I think this deserves a tl;dr... so here it is:
tl;dr: UDK - no Linux support,
iodoom3 - GPL too constrictive,
Unity - no linux support,
OGRE - *shudder*
Maratis - not as "complete" but active, open and friendly

Re: texture properties

I've tried many engines, and Maratis has all the specs I didn't find in other engines:
1) Written in C++
2) Usable with C++
3) OGG support
4) PNG support
5) TTF support
6) OpenGL support
7) OpenCL support
8) Bullet
9) Scriptable with LuaJIT
10) Usable with Code::Blocks and MinGW (because it makes around 8% faster code than VS, and compiles 30 times faster, and has better ANSI C++ support, and more C++1x features, and makes 64-bit code, and has native Linux support too)
11) Expandable Game and Editor with C++ plugin DLLs
12) Free
13) Source code
14) Active development and support
15) 32-bit and 64-bit Windows and Linux support
16) Android support (hopefully soon, or I could try to make it myself after testing the Linux version)
17) Support for own shaders
18) Fixed pipeline renderer support
19) Blender 2.5x exporter
20) Extremely fast (especially if you have seen the MinGW version)
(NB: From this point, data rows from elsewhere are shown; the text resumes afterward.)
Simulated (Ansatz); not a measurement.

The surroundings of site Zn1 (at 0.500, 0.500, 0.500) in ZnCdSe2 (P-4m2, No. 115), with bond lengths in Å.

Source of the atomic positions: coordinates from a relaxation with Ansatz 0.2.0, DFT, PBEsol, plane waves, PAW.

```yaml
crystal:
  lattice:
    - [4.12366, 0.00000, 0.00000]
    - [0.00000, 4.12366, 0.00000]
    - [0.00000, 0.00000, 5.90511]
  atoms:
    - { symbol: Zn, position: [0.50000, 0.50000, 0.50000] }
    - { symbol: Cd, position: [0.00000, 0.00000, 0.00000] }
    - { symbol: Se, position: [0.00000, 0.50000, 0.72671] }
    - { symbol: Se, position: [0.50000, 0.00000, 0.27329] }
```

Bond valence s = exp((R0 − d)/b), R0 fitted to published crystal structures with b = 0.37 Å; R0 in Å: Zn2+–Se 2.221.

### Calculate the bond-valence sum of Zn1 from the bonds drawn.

Last edited by Lumooja (2012-03-09 16:03:11)

Re: texture properties

As an aside...

Lumooja wrote:

10) Usable with Code::Blocks and MinGW (because it makes around 8% faster code than VS, and compiles 30 times faster, and has better ANSI C++ support, and more C++1x features, and makes 64-bit code, and has native Linux support too)
20) Extremely fast (especially if you have seen the MinGW version)

Would love to get your version of this wink

Re: texture properties

Yeah, no problem. I can upload it somewhere on google sites, and also the .cbp project files for Code::Blocks IDE, so you can compile it yourself (and maybe anael wants to copy them into the official source too).

Last edited by Lumooja (2012-03-09 16:16:45)

Re: texture properties

Thank you for the posts. Finding out that other people have similar problems and experiences helps enormously. To speak about my own experiences: I don't know how many people have suggested to use Ogre. Some years ago I tried to install it, on Linux, of course.

Ogre needs lib A, B, C
A needs lib a, b, c
c needs lib aa, bb, cc
bb needs ...

After some days of downloading, compiling and installing libs the last dependencies:

xxx needs yyy, but in the latest version.
The latest version was not compatible with my glibc.
I asked the Ogre people: What to do ?
Answer: Your system is 2 years old, update it.

That time I used Debian, it was hard work to install and configurate the system to get it proper and expedient. Such a system grows over the months and I wasn't ready to put it at risk. Not for Ogre.

------------

Ok, there are a lot of reasons to use Maratis, though it is not complete yet. Now I could continue to ask: Is this possible? How does that work? And what about ...? Let me compress all the questions to a single question:

Your are familiar with Maratis, so do you believe that it will be possible to code Tuxracer with Maratis? Possibly you know Tuxracer, and if not, you can download the current Bunny-Hill version from my website:

http://www.txhome.de/tux/bunnyhill/down … nload.html

Why not going on coding the game with C++? Answer: There's no collision handling. The position, velocity and orientation of the character is merely corrected in each frame and it cannot collide with any object. The code has reached a limit.

Re: texture properties

Compiling Maratis from source with MinGW needs only one little update: The latest FreeType 2.4.8. Everything else compiles with the supplied 3rdparty libs in the SVN trunk.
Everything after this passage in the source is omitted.